See #60 for the fault in your arguments

Absolutely correct, but in this challenge those terms were intangible. In other words, there were no quantitative clues as to amount of energy transferred to heat or sound, etc.

The best I could do was to work in the theoretical theater.

Values for some variables were not given (nor can be calculated). Thus, they must be either considered zero, a standard value, or insignificant within the boundaries of the data provided. The first two factors do not apply so they must be insignificant within the boundaries of the answer. Therefore, the answer should be stated as 7cm/min (or some value between 6.5cm/min to 7.5cm/min).

I have a problem with the data supplied. What shape is the "sticky stuff" objects? Is the stick stuff against the surface of the platform? What initial force will be required to get the 2nd object of sticky stuff moving? What are the drag constants on each object from the sticky stuff? Apparently not frictionless motion. I'd like to see a discussion re are there any achievable conditions that would alter the half-life of isotopes, not including neutron etc bombardment that would change the isotope into a different species.

This method (conservation of momentum) is essentially correct, but the answer is technically incorrect. Each value (measurements) in the problem only had one significant digit thus the answer can only have one significant digit. The answer should be 7cm/min. Since the value 7cm/min ranges somewhere between from 6.5cm/min to 7.5cm/min, the Gibbs free energy for this collision would not be significant (the data was not given anyway). The answer is 7 cm/min.

How about a round number - say 40-m/hour?

Have phun

You missed that kinetic energy is proportional to velocity squared not simply velocity,

ergo K.E.= 1/2MV(squared). If KE(1) = KE(2) then

1/2 M(1)*V(1)squared = 1/2M(2)*V(2)squared.

6*100(squared) = 9*V(2)squared

{root}60,000/9 = V(2)
V(2) = 81.65 cm/min

Not so. DAC was quite correct

You have tried to conserve kinetic energy. But this is only conserved in a perfectly elastic collision - in which event the two objects could not stick together. In other words, kinetic energy is not conserved in an inelastic collision - it is converted to vibration and eventually heat.

What is conserved is momentum, and this is what DAC calculated (and he even explained that this was what he was doing).

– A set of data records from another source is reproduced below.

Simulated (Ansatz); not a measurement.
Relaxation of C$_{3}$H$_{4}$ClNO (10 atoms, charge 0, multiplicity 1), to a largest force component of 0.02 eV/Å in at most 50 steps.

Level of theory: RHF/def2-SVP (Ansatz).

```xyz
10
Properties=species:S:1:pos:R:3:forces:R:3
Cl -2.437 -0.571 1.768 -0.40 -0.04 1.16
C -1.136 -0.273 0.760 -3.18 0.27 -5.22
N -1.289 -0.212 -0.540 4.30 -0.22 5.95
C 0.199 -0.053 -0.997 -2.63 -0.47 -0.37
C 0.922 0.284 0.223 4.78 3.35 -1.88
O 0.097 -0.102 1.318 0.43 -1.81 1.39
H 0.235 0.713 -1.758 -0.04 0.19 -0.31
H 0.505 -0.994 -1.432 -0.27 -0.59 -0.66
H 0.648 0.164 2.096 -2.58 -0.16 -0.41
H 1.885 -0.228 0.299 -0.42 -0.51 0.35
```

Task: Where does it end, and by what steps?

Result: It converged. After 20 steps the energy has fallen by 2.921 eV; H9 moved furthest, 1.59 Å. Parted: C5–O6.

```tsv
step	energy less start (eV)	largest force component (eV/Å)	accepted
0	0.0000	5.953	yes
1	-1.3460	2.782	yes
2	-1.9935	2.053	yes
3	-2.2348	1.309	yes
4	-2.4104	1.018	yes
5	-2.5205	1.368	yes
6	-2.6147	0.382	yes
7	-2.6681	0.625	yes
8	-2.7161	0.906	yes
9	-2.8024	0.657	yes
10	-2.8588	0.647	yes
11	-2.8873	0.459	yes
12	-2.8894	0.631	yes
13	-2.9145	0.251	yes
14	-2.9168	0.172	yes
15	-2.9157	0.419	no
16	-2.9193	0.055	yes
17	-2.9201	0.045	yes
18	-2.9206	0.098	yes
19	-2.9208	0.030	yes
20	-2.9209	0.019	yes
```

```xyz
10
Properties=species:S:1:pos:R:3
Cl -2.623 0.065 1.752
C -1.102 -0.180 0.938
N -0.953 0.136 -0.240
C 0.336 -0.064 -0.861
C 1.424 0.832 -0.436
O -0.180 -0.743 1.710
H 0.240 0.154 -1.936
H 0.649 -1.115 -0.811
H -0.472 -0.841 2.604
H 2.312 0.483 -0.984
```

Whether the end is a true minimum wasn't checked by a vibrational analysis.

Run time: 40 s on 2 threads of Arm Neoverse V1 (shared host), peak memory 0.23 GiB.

Yes, I believe you did miss something. They never stated if the objects were on wheels or sliding along the ground. In any event, you will need to have the coeficient of friction (or rolling resistance) to accurately determine the final velocity of the combined body.

If it is not stated or derivable it is safe to assume those variables as zero. That's pretty much standard practice for all school/university problems.

As I stated earlier AH, omissions can also be a standard condition (e.g. pressure = one atmosphere), but usually (not always) are stated correctly as STP or SRC etc. in the problem. But, more often (you are essentially correct) they should be considered zero or insignificant. This is a hypothetical/idealistic problem, and the answer is 70cm/min. Realistically, the speed of the residual mass would be slower than this value, but the difference would have to be greater than +/- 5cm/min to affect the answer. Data in the problem are at the best weak estimates and ambiguous, suggesting an easy idealistic solution. I think you nailed the answer out of the gate (except for SF).

Conversions...Mass of blocks are in IP units, velocities are in SI units. One of them need to be normalized.

100 cm/min = ≈0.0547 ft/sec

.5*6*(0.0547^2) + 0 = .5*9*vf^2

vf ≈ 0.0446 ft/sec -0R- 81.6 cm/min

Seems to me there is insufficient data to render a meaningful answer. Most (if not all) of you seem to assume that the center of mass of the "projectile" is moving directly at the C.O.M. of the "target", otherwise some of the energy that would go toward its combined final vector would be translated into rotation of the merged body. This would also assume that the resulting centripital forces are not stronger than that of the "stickiness", otherwise the two original bodies would fly apart after impact. But this is all crazy talk on my part anyway... ^¿^

So long as we make the usual assumption of "no external action", this is a challenge where you really do not need any additional information. The point is that both momentum and angular momentum will be conserved.
This means that (ignoring external actions) the centre of gravity of the pair will be moving at the speed stated by Anonymous_Hero before, during and after the collision. This would be true regardless of whether or how the objects join - though you are explicitly told that they do form a "joint object".
Similarly, the angular momentum of the pair will be the same before during and after the collision.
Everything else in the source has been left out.